J-WOTD: ヤメ検 (やめけん)

Kenjiやめけん (yameken)

* “J-WOTD” = “Japanese Word of the Day”

The phrase “yameken” is an abbreviation of the words 検事 (kenji, member of the public prosecutor’s office (検察庁, kensatsucho)) and やめた (yameta, to quit). Quite literally it refers to someone who has quit their role as a public prosecutor. More specifically, it almost always refers to someone who has passed the bar exam after quiting and become a lawyer. I guess it is a little like an elite version of “datsusara” (脱サラ) except it is a lot less common.

The concept is novel as the majority of people who go to work for the kensatsucho are bound to silence and often work there until they retire. It’s a well paid and well respected job so it is generally controversial for them to seek a career elsewhere – let alone when you consider that they have to study for the bar exam at the age of 40+. Those that don’t succeed at the bar exam have been known to seek a career on television by offering political commentary on large criminal cases.

Example of usage:
It was depressing watching that small-town yameken lawyer talk about Jail as though it was part of every day life.

Related vocab: 「ヤメ判」 and 「ヤメ警」

5 thoughts on “J-WOTD: ヤメ検 (やめけん)”

  1. I can’t say Ill be using it often, but nonetheless a very handy addition to the vocab opening a new window into the inner workings of the nipponese system. thank you.

  2. Hmm, yes, I also can not see an immediate need for this one, but as always, when I see a word here it always tends to stick in my mind, and every piece of Japan trivia comes in handy one day!

  3. Just a quick correction: As far as I know, prosecurtors don’t pass the bar exam after they quit, because they have already passed it. In Japan, after passing the bar exam, students then choose whether they want to be a lawyer, prosecutor or judge. Yameken just means the prosecutor who has changed horses mid-stream. Would like confirmation on this one, though.

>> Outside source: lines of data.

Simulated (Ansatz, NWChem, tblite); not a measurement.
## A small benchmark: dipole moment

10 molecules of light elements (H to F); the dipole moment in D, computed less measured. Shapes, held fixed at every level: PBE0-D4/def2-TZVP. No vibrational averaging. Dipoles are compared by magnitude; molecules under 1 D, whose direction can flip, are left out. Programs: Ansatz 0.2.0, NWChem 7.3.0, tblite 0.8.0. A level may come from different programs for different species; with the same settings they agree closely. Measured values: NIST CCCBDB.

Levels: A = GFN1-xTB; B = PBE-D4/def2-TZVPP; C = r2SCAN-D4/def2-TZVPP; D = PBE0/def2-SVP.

  4. Well Mr. Taxman, as is too often the case with people who have anything to do with tax – you are unfortunately right. I’d originally found the whole concept of a 50 yo prosecutor studying for the bar exam to be kind of cool but after a few independent checks, it appears that you are right. These guys are just another version of Datsu-sara. 🙁

    When you pass the bar exam as a student you have the choice of either becoming a private lawyer, joining the public prosecutors office or becoming a judge. Apparently it only takes 2 weeks for a former prosecutor to register as a lawyer. They are often seen as “the lawyer” to have on your case for 刑事事件 (criminal cases). (It’s a shame that no-one told Blue’s friend in the taxi.) The whole theory goes that because they know the “inside” they can put pressure on their old kohais to gain the upper hand in cases. (Apparently there is quite a lot of tension between the police and the prosecutors and so the junior prosecutors are more than happy to do something if it screws the police officer staffed on the same case as them.)

    One of the more famous Yameken is Kazuo Kawakami. He was the head of the Tokyo Prosecutors office when Tanaka Kakuei was done for the Lockheed scandal. Pretty cool place to be. And so what is he doing these days, you might ask? He’s a タレント /TV star on NTV. Apparently he started giving them legal advice but one day ended up costaring with Kikukawa Rei on a TV show. Never missing an opportunity, NTV seem to be flogging his books on their (not very well made) website, too.

    Anyway, I’m getting off the track a little bit. Apologies to Gman and FG who found this a little obscure but let me reassure you, if you ever need to use it, you’ll be glad that you know it! (think: Blue’s mate in the taxi). Let’s be happy that you don’t know – and please don’t ask me how I came across the word at work…

  5. Follow up:
    I was just surfing on the web for some unrelated information and actually came across the official 検察 page. You’ve gotta take a look at this friendly page they use to explain what the kensatsu is to children. I like to call it:

    “The Kensatsu version of the birds and the bees”.

    In all seriousness, after I got past all of that ふり仮名 I actually found part four quite interesting (about the difference between the cops and the prosecutors office. See “keisatsu vs. kensatsu” if you didn’t know the difference either.